LED Paint Booth Fixtures: Not Just Efficient, but Smarter|
Article- October 2011 By Larson Electronics.com
Larson Electronics Paint Spray Booth LED Light Fixture
Spray booth lighting has changed significantly since the early days where simply putting as much light as possible into the booth was the cure for all lighting issues. Although having abundant light in an auto body repair paint booth is certainly important, just adding more and more powerful lights when issues with finish quality and productivity arise is hardly an efficient answer. A paint spray booth is more than just a room for applying finishes and coatings, and must be treated as an environment independent of the auto body repair shop. While simply adding fixtures does indeed add more light, it also increases energy use, maintenance costs, and issues with heat, light fixture failures and operating complexity. A paint spray booth is a specialized environment with unique requirements and purpose specific traits that require all parts of design and construction to work together to form an effective whole. Rather than be considered singularly, paint spray booth lighting should be part of a comprehensive spray booth system chosen according to its ability to maximize the spray booth’s performance.
The typical paint spray booth commonly found in auto body repair facilities is traditionally equipped with T12 fluorescent light fixtures. Long popular with spray booth operators due to their good output, low cost, and wide assortment of bulb choices, T12 fixtures are nonetheless slated for obsolescence due to new federal energy management guidelines that will eventually phase out the T12 in favor of more efficient T8 fluorescent fixtures. The 2005 Energy Policy Act and the Energy Independence Act of 2007 are going to directly affect the availability of potential replacements like eight foot long T12 fluorescent tubes, T12 U-tubes, and T12-f34 tubes, with the net result being their discontinued production and unavailability. F40-T12 fluorescent tubes are already being discontinued, with only the current stocks still available for purchase. There are of course some exceptions contained within these new energy policies, but for the most part, the days of paint booth operators simply loading their spray booth with T12 fluorescents are over.
Considering the fact that there are already excellent alternatives to fluorescent light fixtures available, and that loading an auto body repair paint booth with as many lights as possible is already a poorly efficient way to produce illumination, this is not an entirely negative development. New lighting technologies like LEDs offer the ability to produce illumination that not only rivals or surpasses the fluorescent fixture in light output, but reduces costs across the board as well. While almost anyone familiar with lighting already knows that the LED is a highly efficient light source, less understood are the reasons why they are so much more efficient. Here’s a hint, it isn’t just because they produce more lumens per watt, and thus produce the same amount of lights while using less energy.

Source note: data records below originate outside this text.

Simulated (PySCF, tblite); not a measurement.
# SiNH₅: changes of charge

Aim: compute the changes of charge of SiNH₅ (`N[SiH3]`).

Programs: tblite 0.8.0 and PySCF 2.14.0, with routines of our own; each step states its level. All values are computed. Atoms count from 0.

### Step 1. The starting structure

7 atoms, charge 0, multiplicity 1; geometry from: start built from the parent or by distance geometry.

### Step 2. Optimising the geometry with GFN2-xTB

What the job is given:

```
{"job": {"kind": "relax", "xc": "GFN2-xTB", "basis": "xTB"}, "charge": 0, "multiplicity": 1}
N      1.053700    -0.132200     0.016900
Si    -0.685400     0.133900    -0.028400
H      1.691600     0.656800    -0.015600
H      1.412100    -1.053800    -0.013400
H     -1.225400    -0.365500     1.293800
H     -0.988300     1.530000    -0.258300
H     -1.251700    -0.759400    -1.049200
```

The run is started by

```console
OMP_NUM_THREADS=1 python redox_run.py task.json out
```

For paint spray booths, the efficiency and effectiveness of LED light fixtures stems from the unique way in which LEDs produce light and the inherent design and construction of the LED. In the traditional fluorescent tube, light is produced by using two electrodes to create an electrical arc, which then excites gases and metals contained within a sealed glass tube to produce light. Since the fluorescent tube is round, and the gas ignited along the length of the tube, the resulting light is radiated in all directions. As a result, when you place a fluorescent tube over a given area, only a small percentage of the light radiated from the tube will reach the targeted area. The rest of the light is radiated in other directions, resulting in a lot of light wasted illuminating ceilings, walls and empty space. This is why fluorescent light fixtures usually incorporate a reflector system in order to try and redirect much of this 360 degrees of radiated light downwards towards where it is needed. While this works, much light is still lost due to reflector inefficiency and dissipation.
LED tube lamps designed to replace fluorescent lamps in the spray are booth are much different. LEDs produce light through an electrical process which passes electricity through a small piece of semi-conducting material. As the electrons pass through, they are basically multiplied and cause even more electrons to radiate freely away from the semi-conductor. This is a greatly simplified explanation intended only to demonstrate a point, so bear with us here if you will.
Because of how LEDs produce light, their design and construction is such that an LED resembles little more than a tiny flat square. As a result of this shape, light is emitted only from the top surface of the LED, resulting in light that is highly directional in nature. In fact, this highly directional nature was a major problem for early developers of LED lights as it made it difficult to produce an LED bulb that would evenly illuminate a room in the same manner as a regular incandescent light bulb. Although this problem has largely been solved for the manufacture of incandescent bulb LED replacements, when it comes to replacing fluorescent tube lamps, this highly directional light production is an efficiency bonus. LED manufacturers can in fact now produce LEDs which emit light over a carefully specified angle of radiance such as 120 degrees or 150 degrees rather than the 360 degrees of traditional fluorescent lamps.
In an LED tube lamp designed to replace fluorescent fixtures in the spray booth, the LEDs are arranged in paired rows on a flat circuit board that runs the length of the tube. One half of the tube is an opaque material such as aluminum to provide strength, and the other half a clear material such as glass or polycarbonate. The LEDs face the clear half of the tube, and emit their light only over a 120, 150, or whatever degree of radiance the manufacture has designed into them. When installed in a typical fluorescent spray booth type fixture, the result is that ALL OF THE LIGHT is radiated down onto the work area. So, not only does the LED spray booth light fixture produce as many or more lumens per watt as a fluorescent, but it RADIATES LIGHT MORE EFFICIENTLY. The net result is more light where it is needed, using fewer light fixtures!
As you can likely now see, new lighting technology like LED spray booth lights not only offer a replacement alternative to the soon to be obsolete T12 fluorescent, but they offer a major performance improvement as well. Where you may have once been frustrated by dark spots, poor light uniformity, and the cost of maintaining several large and inefficient fixtures that frequently needed lamp and ballast replacements, LED paint booth fixtures can solve every single one of the problems while improving performance and saving you money as well. Even better, LED light fixtures offer the paint spray booth operator the ability to design his lighting to work more efficiently with the size and shape of his paint booth, putting light precisely where it is needed and not where it isn’t. Indeed, in this case, what worked in the early days is not only no longer an effective answer, but it was never a really good solution to begin with. Paint booth lighting used to be compromise between cost and effectiveness. With LEDs, this is no longer the case.